Generally speaking, professionalisation involves the use of objective criteria, such as standards, metrics and systematic routines, in order to ensure a minimum acceptable level of qualification for a given task. Modernisation, especially in the counterinsurgency context, involves the incorporation of new technologies that promise to improve the execution of that task. Innovations such as the two-way radio, patrol cruiser, 911 system, tear gas, ‘stop and frisk’ and ‘broken windows policing’ have all emerged from these reform processes.
On the surface, professionalisation and modernisation appear to be constructive practices – and that is precisely the point. Each of these ‘reform’ strategies is politically expedient for the survival of institutions that have often come under intense scrutiny, and for good reasons. They are practices that quite literally justify and self-perpetuate themselves by failing. Excessive violence, among other shortcomings common to counterinsurgency, logically creates the need for more training and new technological developments.
Due to its purported embrace of politics and tactical flexibility, the pursuit of counterinsurgency will continue to be alluring to those interested in upholding the status quo. The promises of reform through professionalization and modernization create the illusion of change while always failing to disrupt its fundamental nature.
Combatting counterinsurgency: Empowering social movements
For the world’s marginalised, the counterinsurgency agenda is neither abstract nor obscure but is an everyday lived reality. The constant surveillance, harassment, and killing are grotesque manifestations of bigger social and political projects of domination: capitalism, fascism and imperialism. The coercive apparatus is the corporal enforcement mechanism through which these oppressive structures are maintained. Dismantling the global counterinsurgency agenda has to be an essential element in the pursuit of a more comprehensive emancipatory vision.
The struggles seeking to overturn the current global coercive apparatus are highly unbalanced. Those in power, regardless of political ideology, benefit enormously from the order it sustains. While these same individuals package various ‘reformist’ agendas as crisis-management tools, social and political liberation movements have been and continue to be the vanguard of substantive reimagination and transformative change.
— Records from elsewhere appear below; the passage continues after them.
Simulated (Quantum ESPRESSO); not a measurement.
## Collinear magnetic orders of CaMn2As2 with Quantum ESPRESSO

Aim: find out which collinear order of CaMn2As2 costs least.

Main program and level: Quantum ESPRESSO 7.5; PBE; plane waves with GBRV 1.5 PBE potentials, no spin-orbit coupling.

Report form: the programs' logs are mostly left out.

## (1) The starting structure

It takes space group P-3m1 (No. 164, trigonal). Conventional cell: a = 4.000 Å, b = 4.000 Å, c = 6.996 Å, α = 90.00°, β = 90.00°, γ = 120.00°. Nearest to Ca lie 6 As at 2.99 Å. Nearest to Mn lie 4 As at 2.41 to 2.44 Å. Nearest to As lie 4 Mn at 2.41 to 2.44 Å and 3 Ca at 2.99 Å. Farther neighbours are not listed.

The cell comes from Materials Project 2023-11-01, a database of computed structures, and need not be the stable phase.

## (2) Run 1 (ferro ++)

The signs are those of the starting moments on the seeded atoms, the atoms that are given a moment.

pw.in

The question, then, is how reconceptualising the US and contemporary global coercive apparatus as a form of counterinsurgency warfare can inform emancipatory political and social movements. Just as applying the framework of counterinsurgency can help explain the historical and institutional legacies of the coercive apparatus, it also helps shed further light on many well-studied aspects of social and political movement theory and practice. The counterinsurgency lens makes three of these particularly salient:
1. A globalised movement
The realities of the US empire following the Second World War have meant that its own expertise in population-based control tactics have become the model for much of the world. For social movements, this increasingly means that international solidarity, cross-movement information sharing, and globalised initiatives are more important and relevant than ever.
Solidarity remains at the heart of articulating a global struggle. For many, the concept may feel intangible and rely too much on lofty ideals such as a universal concept of what it means to be human, and a willingness to see the suffering of others as collectively detrimental. These are indeed important components of building a deeply interconnected emancipatory movement. But for anyone who finds it hard to see such interrelatedness in the abstract, the use by the most powerful of counterinsurgency across history and geography illustrates a far more concrete and direct connection among so many contemporary struggles. The elite concentration of wealth, the destruction of the world’s natural ecosystem, and the insidious violence of racism and imperialism everywhere are all enforced using the same tactics.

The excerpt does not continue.